Australia’s native forests are not only home to some of our most vulnerable and threatened species, they hold critical cultural and ecological value. While native forest logging is being phased out in Western Australia and Victoria, other states are failing to take action to protect these iconic and precious ecosystems from logging.

Join former Senator and Leader of the Australian Greens, Bob Brown and Professor Brendan Mackey, Director of the Griffith Climate Action Beacon at Griffith University, to discuss how native forest logging has been successfully phased out in in other jurisdictions, as well as the opportunities for greater forestry protection and restoration in Australia.

Speakers

Bob Brown is an Environmentalist and his credo is ‘one person, one vote, one value, one planet’. From leading the seven-year campaign to save Tasmania’s wild Franklin River from damming, through thirty-years of helping develop Green politics, along with his advocacy of global democracy, Bob promotes alternatives to humanity’s rapid destruction of life on Earth. Bob served in the Tasmanian Parliament from 1983 to 1993 and led the five Greens in the balance of power after 1989. Besides being jailed for 17 days during the Franklin River blockade in 1982, Bob was locked up for 11 days, and strip-searched five times in 1995 for joining a blockade of bulldozers invading the Tarkine wilderness. In the Senate from 1996, Bob and his fellow Greens failed to convince either of the two old parties on equal marriage, euthanasia laws, compensation for the ‘Stolen Generation’, humane treatment of refugees or ending junk food advertising in children’s tv viewing hours. However he succeeded in interrupting the speech of President George W Bush in 2003 after the illegal invasion of Iraq. Bush later shook his hand. Bob set up the Bob Brown Foundation in 2012, after leaving the Senate in 2012 and is a vigorous national environmental group which takes peaceful direct action to stop environmental vandalism. Its flagship campaigns are to protect Tasmania’s Takayna rainforest, wildlife and Aboriginal heritage and to end native forest logging nationwide. BBF is working to end fish farm feedlots in the seas and to protect Antarctica, including its krill and marine ecosystems. In 2022 Bob took part in The Giants, a feature film about forests.

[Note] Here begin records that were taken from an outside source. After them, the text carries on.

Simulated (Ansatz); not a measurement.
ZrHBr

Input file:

Polly Hemming is Director of the Australia Institute’s Climate & Energy program. She has extensive experience working in policy, marketing and engagement roles in both not-for-profit and public sectors. Her current work focuses on carbon and environmental markets, climate integrity and greenwashing. Having previously led the development of a government eco-label recognising voluntary climate action by the private sector, she maintains a strong interest in non-state climate ambition and the policies and regulation that interact with this. Polly’s previous roles have included academic publishing, remote Indigenous education, refugee advocacy and science communication, bringing a range of perspectives and experiences to her work.

Prof Brendan Mackey is Director of the Griffith Climate Action Beacon at Griffith University, Queensland. He has a PhD in plant ecology from The Australian National University. He has over 300 academic publications in the fields of climate change research and biodiversity as well as related topics in environmental science and policy. Brendan was a Coordinating Lead Author for the 2022 Intergovernmental Panel on Climate Change IPCC 6th Assessment Report, Working Group II – impacts, vulnerability & adaptation.